From Cambridge to Eternity: “Robinson Crusoe’s Currency”

 

Suppose Robinson Crusoe’s life on the Island.

            As usual, he on arrival comes across good news and bad news. The bad news is that he finds himself empty-handed: he owns no physical capital. The good news is that he is all by himself and that he owns bountiful human and natural capital.    

            Ironical but true, he is enormously wealthy but extremely poor: the former is a matter of assets (T0), while the later productivity (T-1). A lesson: Consumption is not a function of wealth, contrary to the general practice in macroeconomics. To be mathematically correct, before consumption we have to differentiate the wealth variable with the time variable. After all, production to consumption (T-1) is to Economics what wealth is to Finance (T0). Don't mix 'em. 

            Like any other creature in Here, Crusoe is endowed with 24 hours per day. He wakes up early in the morning and searches something to eat while spending some time. Cherries are abundant but his demand therefor declines unit by unit because his stomach capacity is limited and because he has many other things to do. When it comes to foods, he makes balance among various marginal benefits available; more specifically, the utility of his choice is nearly the same as the best forgone opportunity. He always and everywhere stands at the margin of some kind.   

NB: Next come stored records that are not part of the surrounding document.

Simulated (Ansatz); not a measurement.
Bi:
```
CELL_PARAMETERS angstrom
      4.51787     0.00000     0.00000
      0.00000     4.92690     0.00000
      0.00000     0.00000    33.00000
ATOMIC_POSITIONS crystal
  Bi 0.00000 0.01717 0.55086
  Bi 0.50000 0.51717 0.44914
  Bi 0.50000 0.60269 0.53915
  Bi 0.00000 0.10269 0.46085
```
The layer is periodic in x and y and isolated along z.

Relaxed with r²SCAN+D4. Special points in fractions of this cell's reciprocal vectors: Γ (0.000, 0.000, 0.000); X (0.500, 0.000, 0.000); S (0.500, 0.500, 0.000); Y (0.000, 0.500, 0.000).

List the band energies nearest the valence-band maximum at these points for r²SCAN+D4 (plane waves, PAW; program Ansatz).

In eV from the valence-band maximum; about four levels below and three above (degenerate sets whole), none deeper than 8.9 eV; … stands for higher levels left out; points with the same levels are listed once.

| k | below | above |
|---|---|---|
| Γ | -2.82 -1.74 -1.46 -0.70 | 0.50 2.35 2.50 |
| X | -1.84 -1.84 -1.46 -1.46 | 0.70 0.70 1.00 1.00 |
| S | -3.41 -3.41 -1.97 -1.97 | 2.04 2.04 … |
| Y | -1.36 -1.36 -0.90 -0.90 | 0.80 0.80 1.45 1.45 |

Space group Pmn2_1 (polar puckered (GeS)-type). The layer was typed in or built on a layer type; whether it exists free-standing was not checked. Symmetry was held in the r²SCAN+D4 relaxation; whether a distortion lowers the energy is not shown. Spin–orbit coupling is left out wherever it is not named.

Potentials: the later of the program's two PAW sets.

          Appetite gratified, he takes some rest, one of the two most essential services in life: the other is of course sleep. He never thinks either of the two, may they be called “leisure,” to be wasteful of time. He sometimes jogs, runs, hikes and swims partly for the utility in the name of “fun” and partly for exercise by way of investing in the human asset. When hungry for fish fillets or meat, he spends some time making coarse-yet-convenient instruments for the sake of catching “live stocks.” Around dusk, he prepares an instant place to sleep on. Each and every activity or inactivity costs the currency of time.

            He sleeps dreaming a better future with ever more and ever better utilities. Particularly for that purpose he with a short or long view stacks up human and physical assets with time saved out of the consumption purpose. For him, the choice is without exception between the present and the future. As such, savings are no less for the future than the investment is. Equipped with the three R’s, he is well aware that anything unconsumed equals investment for the short or long run.    

 

In the Dictionary. There are no such things as: saturation of desire, throwing utilities in the sea, waste of time, trade, money, and so on; ineffective demand, liquidity trap, paradox of thrift, the Keynesian cross, the multiplier effect, secular stagnation, a cross-sectional time dimension, the Slow growth, and so forth

            What is in: time, utilities, human asset, physical assets, goods, services including leisure, production, consumption, saving-cum-investment, insatiable desires, thinking at the margin, currency, and the like. “Currency”: the means beyond control yet the most utile to the end.


          The time (period) is the most basic currency as for Robinson Crusoe. What for you?